Until recently, my writing workflow had been pretty simple: on a laptop or ipad, I wrote novel length stuff or collected works in a binder in Scrivener, and for shorter pieces, I wrote in Pages. These both synced with my desktop, an imac, and that was that (except occasional corrupted files from dropbox in scrivener. Dropbox is nasty like that).
I've since been trying to expand out the ecosystems I'm on. I love Scrivener, it's a powerful tool for writing cohesive projects, including exporting the projects to an ebook format, or now to a Velum format for better ebook formatting. But it's Mac and Windows, and importantly, won't work on my Raspberry Pi 4. The RPi has been a toy to play with, but the built in VNC software lets me remote in from anywhere (I'm on a computer outside my house right now, remoted in), and suddenly I have a little writing focused box that I've wanted for a while.

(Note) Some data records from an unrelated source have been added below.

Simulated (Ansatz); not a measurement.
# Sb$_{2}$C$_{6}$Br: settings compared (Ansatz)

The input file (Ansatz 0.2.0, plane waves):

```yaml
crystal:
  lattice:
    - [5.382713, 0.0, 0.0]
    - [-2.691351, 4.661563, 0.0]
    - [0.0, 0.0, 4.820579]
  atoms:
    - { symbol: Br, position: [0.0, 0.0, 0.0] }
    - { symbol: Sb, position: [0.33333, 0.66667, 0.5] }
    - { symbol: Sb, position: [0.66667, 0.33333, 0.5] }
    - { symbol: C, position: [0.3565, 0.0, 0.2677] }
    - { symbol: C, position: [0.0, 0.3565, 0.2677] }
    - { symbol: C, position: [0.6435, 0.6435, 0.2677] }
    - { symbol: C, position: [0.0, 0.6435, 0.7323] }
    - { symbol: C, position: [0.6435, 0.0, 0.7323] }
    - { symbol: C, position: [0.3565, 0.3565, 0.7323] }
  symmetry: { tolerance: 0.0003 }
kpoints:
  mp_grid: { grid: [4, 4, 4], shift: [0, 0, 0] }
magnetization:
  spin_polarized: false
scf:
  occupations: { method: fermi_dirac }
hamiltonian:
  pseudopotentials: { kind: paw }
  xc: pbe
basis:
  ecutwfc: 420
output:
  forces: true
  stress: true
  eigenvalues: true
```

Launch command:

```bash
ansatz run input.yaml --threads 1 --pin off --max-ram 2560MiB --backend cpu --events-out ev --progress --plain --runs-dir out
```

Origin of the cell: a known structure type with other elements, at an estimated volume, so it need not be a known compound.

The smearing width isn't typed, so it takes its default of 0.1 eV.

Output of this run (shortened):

So, how do i make this work?
Much like markdown, I feel like a lot of people try to make github be their everything. This worked for a bit, but the process of checking in changes and pushing up to a master was cumbersome and not what I wanted to do every time. I have an abandoned github account now, so that's fun.
This was a world of hurt until I figured out how to get syncthing running properly. I got pretty happy with it, except that eventually I found that dropbox would cause some of the programs and apps I used to absolutely freak out after a while. So this I had to abandon too.
As much as I am loathe to add yet another subscription on to my life, this works pretty well, and I can run it truly across platform: Mac, Windows, Linux, including ARM64 for the RPi (running on Ubuntu MATE install), and iOS. Setting up vaults for syncing is just a little goofy, but it works, and that's what's important.
So with this personal project I've been working on, my workflow has been draft in Obsidian, and when that draft is done, copy and paste the text into a Scrivener binder. From there, I have a lot more control over how I work with the text and where it goes. Plus, it's nice to have the built in redundancy, just in case.